WWTF-Project, Institute for Art Theory and Cultural Studies
Michael Zinganel and Michael Hieslmair
When increasing numbers of people are obliged to spend increasing amounts of time in transit then transition nodes, hubs, and terminals along their primary routes acquire ever-greater significance. Where traffic comes to halt exchange between actors en route happens. These nodes do not only represent non-spaces par excellence but polyrhythmic spatial ensembles of social encounter, linked to their temporal adaptability - reacting on daily, weekly and seasonal rhythms of traffic flows and overall policing. Their character therefore can change to intimate spaces of emotional experience, hubs of communication, or spaces of commerce. If we follow Henry Lefebvre's thesis that urbanity is no more defined by density but by the degree of difference performed at specific places then these nodes paradigmatically represent new forms of urbanity and public space where individual's routes, routines and rituals, political transitions and urban transformations, and their interdependence of each other can be explored.

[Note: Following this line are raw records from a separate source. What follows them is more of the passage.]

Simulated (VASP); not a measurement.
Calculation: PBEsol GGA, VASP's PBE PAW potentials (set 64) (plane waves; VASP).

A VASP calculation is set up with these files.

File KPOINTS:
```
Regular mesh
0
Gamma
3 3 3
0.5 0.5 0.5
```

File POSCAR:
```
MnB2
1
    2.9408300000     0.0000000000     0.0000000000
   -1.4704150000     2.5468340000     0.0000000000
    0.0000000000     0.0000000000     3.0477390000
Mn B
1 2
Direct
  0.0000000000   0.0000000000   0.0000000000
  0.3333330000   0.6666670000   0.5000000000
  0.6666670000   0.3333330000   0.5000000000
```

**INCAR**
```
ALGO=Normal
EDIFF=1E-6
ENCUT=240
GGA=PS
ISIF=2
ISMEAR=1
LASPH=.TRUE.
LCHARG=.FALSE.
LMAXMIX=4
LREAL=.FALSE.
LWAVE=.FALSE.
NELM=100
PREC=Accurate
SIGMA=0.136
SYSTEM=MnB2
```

This project will investigate three nodes of transnational mobility and migration alongside major trans-European traffic corridors, arranged in the triangle Vienna (AT) - Rouse (BG) - Tallinn (EST). Using a transporter van, that also serves as a mobile laboratory storing artistic artefacts, comics, and maps, each of which representations of preliminary research that serve as a trigger for episodic in-situ interviews the research team will generate forms of knowledge from individuals on route that will later be transformed into large scale art installations at these sites (and in art institutions nearby). The goal of the project will be to develop a networked "cartography" of hubs and routes that displays both supranational developments and individual experiences of mobile actors as well as the impact of both on the transformation of the urban fabric.